Bowlers aim to avoid another battering
Oh seaming pitch, where art thou? It has been painful to watch batsmen v batsmen v rain so far. The first three one-dayers have been like matches in India, the only difference being the greener and smaller grounds. Why bother making a two-day journey across the world for the same brand of cricket, the Indians must be thinking.
If you had stopped following cricket after India's 2002-03 tour of New Zealand, you would need to pinch yourself to make sure these matches are being played in the same country. The younger batsmen in the Indian squad must be thinking what the fuss about difficult pitches, cold weather and low totals was about. But the pitches in New Zealand have changed, a prime example being Australia's failure to defend 340 twice two years ago.
Going into the fourth match in Hamilton, the talk has been about what is a defendable total. Going by the evidence from Christchurch, it's not 340. New Zealand's bowlers have talked about mysterious plans that they haven't been able to execute against India's batsmen. In the only innings that was uninterrupted by rain, the bowlers didn't seem to have any.
If Brendon McCullum is to be believed Seddon Park, the venue for Wednesday's match, should present the bowlers with a similar test. The boundaries are not as absurdly short as those at Christchurch's AMI Stadium but they are still not big enough to give batsmen headaches.

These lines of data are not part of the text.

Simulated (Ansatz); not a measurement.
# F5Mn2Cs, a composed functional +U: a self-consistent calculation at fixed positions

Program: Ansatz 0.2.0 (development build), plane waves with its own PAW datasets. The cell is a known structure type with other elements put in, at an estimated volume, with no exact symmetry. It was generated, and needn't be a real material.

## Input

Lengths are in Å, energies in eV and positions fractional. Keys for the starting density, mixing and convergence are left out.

"We've seen plenty of runs on this surface in one-day cricket over the last two years," McCullum said. "I think tomorrow will be no different, and no doubt another high-scoring game. That's something the bowlers will have to get their heads around."
The sparse crowds in New Zealand have been treated to all kinds of good batting: Virender Sehwag's aggressive fifties at the top, Sachin Tendulkar's masterful 163, Jesse Ryder's maiden century in a losing cause, and McCullum's ability to score despite him not being at his best. The bowlers, however, seem to have gone missing, with the exception of Daniel Vettori and, to a certain extent, Harbhajan Singh.
Well Vettori did go missing in the third game, physically, to be with his wife who gave birth to their first child. For India, Praveen Kumar has been canny in patches, but ordinary at other times. Zaheer Khan and Kyle Mills, the men with big reputations, haven't been effective.
By now the bowlers must have started feeling for each other; they are a community that has been schemed against. They will also know that extra effort is necessary because the bowling conditions are unlikely to improve. It's a tough challenge with only a two-day gap between highly-charged games. In fact there was only a day's gap before the Christchurch ODI, during which the teams had to travel.
Spare a thought, too, for the less-experienced bowlers. Men like Iain O'Brien and Ian Butler, who is making a comeback from injury, and Munaf Patel, who had just started to find form. Their failure in such a hostile environment is not an accurate indicator of ability but it could decide the length of their careers. It is a massive test for all of them and they need to find a way. If they do, it will be fun to watch: Vettori making up for short boundaries with changes of pace and angles, Zaheer drawing on his experience of unhelpful subcontinent wickets.
There is an inherent flaw in the modern cricketing language too. Commentators, captains, experts instinctively call a flat track a "good pitch". A pitch which assists bowling is put in the "not-of-international-standard" category.
Tendulkar recently criticised the pitches on the last tour to New Zealand thus: "The wickets are great [this time around]. Not only players, but the spectators are also enjoying it. Last time we came here the bowlers got false confidence and the batters were looking for technical problems which didn't exist. I have at least not played on tracks like those and it wouldn't be ideal for the spectators either."
Most of it is fair comment, but the pitches are not great this time either. Not with the small boundaries at least, where edges and dabs go for boundaries and sixes. Won't the easy runs give some of the batsmen false confidence? Wouldn't bowlers be looking for faults that might not even exist when they look at their figures? The bowlers won't be thinking of all that though for they are facing the ultimate test of their skill and acumen.